Aliases in SQL is just used in Table and Column in the fromClause and selectClause. So, like Aggregate, aggr_expr is NamedExpr, but group_expr isn't.
In addition, I find some Filter Expr use Alias after rewrite which make logicplan can be connected after rewrited.
It's related with #1319 #1316
It mayn't a good way by using alias. Because we must add alias after write Expr.
BTW, projection is same. we must add alias after rewrite plan
I think it is a future ticket.
I plan on working on this since I think it will solve some problems I am running into when working with expressions and schemas.
I spent some time on this and I am no longer sure that this change makes sense. We have a lot of optimizer rules that recurse through expression trees rewriting them and if we move the Alias variant out of the Expr enum it complicates things because we still need to recurse into the expression contained within the alias. It doesn't feel like the effort here justifies the benefit, IMO.
There are other Expr variants that only make sense in certain contexts as well. We can't have an Expr::Sort in a projection, for example. Maybe we just need some validation rules to ensure plans make sense and better utility methods for dealing with alias in cases where it is not valid?
I run into this recently. When constructing VALUES via API, the Alias expression can be thought to allow aliasing the VALUES columns, but this didn't work, alias got (silently) ignored. From such "unpleasant surprise" perspective, I would consider this as a bug.
To me, alias is not an expression at all. It's a feature of a select clause and would be best modeled as such.

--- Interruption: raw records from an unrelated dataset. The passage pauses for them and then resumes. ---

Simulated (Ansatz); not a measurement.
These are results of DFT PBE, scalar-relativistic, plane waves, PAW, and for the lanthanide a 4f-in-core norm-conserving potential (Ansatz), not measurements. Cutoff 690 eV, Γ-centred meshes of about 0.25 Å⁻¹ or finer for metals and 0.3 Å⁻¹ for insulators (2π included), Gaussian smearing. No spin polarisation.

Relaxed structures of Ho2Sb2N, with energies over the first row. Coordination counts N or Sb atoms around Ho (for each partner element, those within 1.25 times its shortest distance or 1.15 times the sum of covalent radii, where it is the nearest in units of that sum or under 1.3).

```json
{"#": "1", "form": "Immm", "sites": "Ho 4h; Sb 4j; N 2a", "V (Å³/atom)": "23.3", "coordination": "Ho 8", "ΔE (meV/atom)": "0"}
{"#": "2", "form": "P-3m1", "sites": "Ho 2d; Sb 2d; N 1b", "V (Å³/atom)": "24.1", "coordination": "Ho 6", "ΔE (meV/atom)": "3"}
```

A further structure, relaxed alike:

There are other Expr variants that only make sense in certain contexts as well. We can't have an Expr::Sort in a projection, for example.
That's a good point and good example.
To me, in ORDER BY <expr> [ASC/DESC] [NULLS FIRST/LAST], the <expr> part is an expression (any expression), and the other attributes (asc/desc, nulls first/last) are attributes of the sorting. They don't have to be modeled as "an expression".
I run into this recently. When constructing VALUES via API, the Alias expression can be thought to allow aliasing the VALUES columns, but this didn't work, alias got (silently) ignored. From such "unpleasant surprise" perspective, I would consider this as a bug.
I agree it sounds like a bug to me
To me, alias is not an expression at all. It's a feature of a select clause and would be best modeled as such.
Theoretically I think this makes sense
One thing that is different about DataFusion than other systems is that the schemas are based on name (rather than column order) and the names of the columns are derived from the expressions
So the point is that an expression like a + 5 + 1 will result in a column named approximately "a + 5 + 1" -- so when the optimizer passes rewrite expressions they need to preserve the output name, and they do so using Expr::Alias
So in this case
a + 5 + 1
Becomes
a + 6 as "a + 5 + 1"
That rewrite can happen in multiple parts of the plan, not just the select list
There are likely other ways to handle this than Expr::Alias (a separate list on Projection, for example) but I do think alias is used widely
There are other Expr variants that only make sense in certain contexts as well. We can't have an Expr::Sort in a projection, for example.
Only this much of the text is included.